Pega System
Principal Cloud Development Engineer - ML & AI
June-2021 to PRESENT
- Implemented Service mesh practices such as traffic management, security, deployment, Session Affinity using Istio
- Managing Kubernetes environment(s) for multi-tenant application deployment, upgrade. security, scalability, HA using Terraform, EKS, Helm Charts
- Implemented Design Patterns such as Retry, Circuit breaker, Ratelimit using istio & Gloo Edge
- Implemented Canary Deployment using ArgoCD in K8S Cluster
- Implementing the Observability practices (metrics, traces, logging) using prometheus, jaeger, fluentd & newrelic
Principal System Engineer - Cloud
Oct-2018 to May-2021
- Design, Develop, deploy and maintain the high available, scalable and reliable microservice architecture
- Identifying the pain points in the operations and automating the solutions to reduce the toil
- Develop automations to decrease the Mean Time To Detect and Mean Time to Recovery
- Design and implement the Event Driven Auto Remediation for critical alerts triggered by datadog and Pega APM
- Design and implement observability practices such as logging, metrics, tracing using open source softwares such as prometheus, grafana, Elasticsearch - Beats for microservice architecture
- Design solutions to measure uptime, availability, cost-optimization, capacity monitoring.

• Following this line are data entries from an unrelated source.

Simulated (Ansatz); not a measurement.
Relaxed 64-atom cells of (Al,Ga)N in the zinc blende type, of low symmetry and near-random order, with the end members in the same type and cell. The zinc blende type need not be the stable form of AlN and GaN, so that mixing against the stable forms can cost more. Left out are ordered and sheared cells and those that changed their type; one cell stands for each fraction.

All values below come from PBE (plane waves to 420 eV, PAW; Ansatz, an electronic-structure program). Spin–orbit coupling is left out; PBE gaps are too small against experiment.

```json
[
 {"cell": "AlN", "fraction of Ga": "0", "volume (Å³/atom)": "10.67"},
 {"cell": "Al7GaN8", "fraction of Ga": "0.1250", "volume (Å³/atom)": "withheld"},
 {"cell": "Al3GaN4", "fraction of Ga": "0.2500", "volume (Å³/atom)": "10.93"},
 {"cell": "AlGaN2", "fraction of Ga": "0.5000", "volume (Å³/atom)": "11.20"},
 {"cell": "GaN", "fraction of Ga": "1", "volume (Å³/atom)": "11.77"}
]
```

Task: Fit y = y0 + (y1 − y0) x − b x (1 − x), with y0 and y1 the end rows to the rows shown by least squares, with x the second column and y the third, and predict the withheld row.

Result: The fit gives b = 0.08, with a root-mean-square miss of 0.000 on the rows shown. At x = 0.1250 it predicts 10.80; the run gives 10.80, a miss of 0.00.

- Proactive monitoring for a large fleet of cloud resources and reporting them and designing the solutions to fix the addressed issues.
- Designed and successfully implemented microservice architecture with best suited design patterns for reliable, scalable, secure applications in the cloud.
- Developed and deployed container orchestration using terraform, kubernetes, helm charts, kops.
- Developed and managed multiple Dockerfiles, compose files for containerized applications.
Automations
- Forensic Analysis: To reduce Mean Time to Detect the system outage, a python package is created to scan a fleet of instance’s cloudwatch logs for the given time window and display html output consisting of exceptions, timestamp, number of occurrences per instance along with the whole summary of cluster for the affected environment.
- Stack Health Validation: A consolidated status page of the particular client environment is designed using AWS SSM run command, python script to gather the indicators and health of the customer environment consisting of multiple tiers of instances.
- Database Health: SQL statements based on SOP along with postgresql’s psql utility to get the health of the postgres engine running in AWS RDS. It lists out long running queries, top tables by size, number of connections by clients, Vacuum and bloat info, list of schemas, etc..
- JVM dump collection & Analysis: A simple utility to get the thread dumps and heap dumps from the tomcat container and then push it to the analyzing tool.
- SLA and SLI Metrics: With the help of different AWS and datadog metrics, measuring the Service Level Availability and Indicators for the month for all clients.
- Event Driven Auto-Remediation: Handling of 3 types of alerts are automated using EDAR principles. The solution uses event source (Datadog/APM), SNS, Lambda, Python REST API and AWS SSM run commands to accomplish the tasks.
- Disk cleanup: It cleans the disk space usage in the ec2 instances.
- JVM OutOfMemory & Memory Analysis: It collects the heap dump, remediates the JVM, analyzes the heap dump and notifies over the Webex Chat.
- Kafka Offline Partitions or URP: It identifies the kafka broker which has offline partitions or under replicated partitions and recovers the service.
- Time Series metrics: Created kubernetes cronjob to run the python script (uses boto3 + Pandas) to collect the metrics using DB query from ~2000 RDS instances, feeds the output csv into InfluxDB. Grafana dashboards are created to display these metrics.